High school student forced to take off Black Lives Matter mask at graduation ceremony, family says
A Black student was forced to take off his Black Lives Matter face mask in order to graduate, his family says.
Dean Holmes, a student at York Catholic High School in York, Pennsylvania, put on a Black Lives Matter mask under his face shield at his July 28 graduation ceremony.
As students lined up before the ceremony started, the school’s principal pulled him away in front of other students and told him to take off the mask, Holmes told CNN.
Holmes had previously been told by another school official to take the mask off, so he eventually relented for fear to not being able to walk across the stage, he said.
“I was so mad. I was shaking during the graduation, tapping my leg on edge…when it was over, I couldn’t believe it,” said Holmes.
York Catholic had opted to give every student a face shield instead of a mask for the ceremony.
Holmes’s father, John, took to Facebook on Saturday saying that the school stifled his freedom of expression and jeopardized his health.
” … the capricious action taken against my son demonstrates that York Catholic High School has miles to go before they can put the ugliness of unconscious bias and racism to sleep. As a parent I will not stand for my son being humiliated publicly, having his basic human dignity crushed on what should have been one of the happiest days of his young life,” he wrote in the post.
Both he and his wife were also wearing Black Lives Matter masks during the ceremony, he told CNN.
No masks with messages for graduation, school said
In a statement August 2, Arthur Full, chairman of the York Catholic School Board, said it was standard “decorum” for students to not wear any messages and that any graduate would have been asked to remove it.

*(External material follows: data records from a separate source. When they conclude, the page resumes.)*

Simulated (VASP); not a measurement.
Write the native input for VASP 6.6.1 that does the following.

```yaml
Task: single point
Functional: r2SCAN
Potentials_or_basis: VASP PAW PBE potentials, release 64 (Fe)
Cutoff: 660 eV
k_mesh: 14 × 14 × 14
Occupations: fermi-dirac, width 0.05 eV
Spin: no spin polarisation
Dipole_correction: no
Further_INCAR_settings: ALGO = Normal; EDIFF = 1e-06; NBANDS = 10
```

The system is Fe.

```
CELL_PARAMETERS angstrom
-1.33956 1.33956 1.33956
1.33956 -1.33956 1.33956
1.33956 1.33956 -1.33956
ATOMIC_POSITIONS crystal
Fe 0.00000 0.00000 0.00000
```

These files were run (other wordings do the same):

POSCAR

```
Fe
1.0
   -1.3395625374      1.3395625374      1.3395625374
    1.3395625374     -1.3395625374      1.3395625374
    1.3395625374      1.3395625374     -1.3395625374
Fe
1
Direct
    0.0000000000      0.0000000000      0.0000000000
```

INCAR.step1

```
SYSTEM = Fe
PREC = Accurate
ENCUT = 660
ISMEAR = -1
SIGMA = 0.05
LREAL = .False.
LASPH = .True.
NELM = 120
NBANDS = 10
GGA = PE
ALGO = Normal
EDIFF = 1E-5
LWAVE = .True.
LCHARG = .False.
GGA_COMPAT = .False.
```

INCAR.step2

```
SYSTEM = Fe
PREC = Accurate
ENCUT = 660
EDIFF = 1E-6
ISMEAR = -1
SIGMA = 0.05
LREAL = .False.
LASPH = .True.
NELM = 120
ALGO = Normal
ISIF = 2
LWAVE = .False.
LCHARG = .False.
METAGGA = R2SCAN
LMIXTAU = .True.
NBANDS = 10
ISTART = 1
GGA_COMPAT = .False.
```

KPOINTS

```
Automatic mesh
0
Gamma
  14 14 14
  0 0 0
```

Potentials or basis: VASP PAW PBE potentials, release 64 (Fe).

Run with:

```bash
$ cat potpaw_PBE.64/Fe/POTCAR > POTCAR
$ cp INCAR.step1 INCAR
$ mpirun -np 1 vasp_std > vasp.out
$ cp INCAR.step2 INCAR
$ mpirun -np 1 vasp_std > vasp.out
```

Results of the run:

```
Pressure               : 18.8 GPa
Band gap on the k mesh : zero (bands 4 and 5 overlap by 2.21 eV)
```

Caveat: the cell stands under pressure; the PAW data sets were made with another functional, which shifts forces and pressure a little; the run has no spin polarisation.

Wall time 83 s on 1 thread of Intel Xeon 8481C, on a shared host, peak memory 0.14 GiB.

Two other students previously asked and were given permission to wear a solid color mask under the face shield, unlike Dean, Full explained.
“We wish to re-emphasize that York Catholic believes in the dignity of all human persons, and the equal treatment of all people. We encourage our students, faculty, and alumni to engage in personal conversation, continue to listen with open hearts, always strive for better understanding, and grow as a supportive community of love and respect,” the statement continued.
Family says school didn’t say no masks with messages
They were not told beforehand that masks with messages would be disallowed at the ceremony, the family said.
They also dispute several assertions in the school statement. According to the family, Dean had his mask on throughout the day and did not just put it on right before the ceremony, as the school said. Also, Dean was publicly told to take off the mask, not privately, as the school statement notes. The family also says Dean didn’t have his temperature taken prior to the ceremony, despite the school saying he did.
The school declined to comment further beyond its original statement.
“The high school experience has been one thing after the other. He’s had so many experiences that have really tried to belittle him and knock him down,” said the father.
Going forward, Dean said he hopes to channel the graduation experience in his future studies at New York University in the fall. The incoming economics major said he will join NYU’s Black Student Union and hopes that he will be able to link his experience to a class he will take this fall entitled “Cultures and Contexts: African Diaspora.”
“Black Lives Matter is a statement that my life matters,” Dean said. “It has nothing to do with politics, it’s just a basic human rights issue.”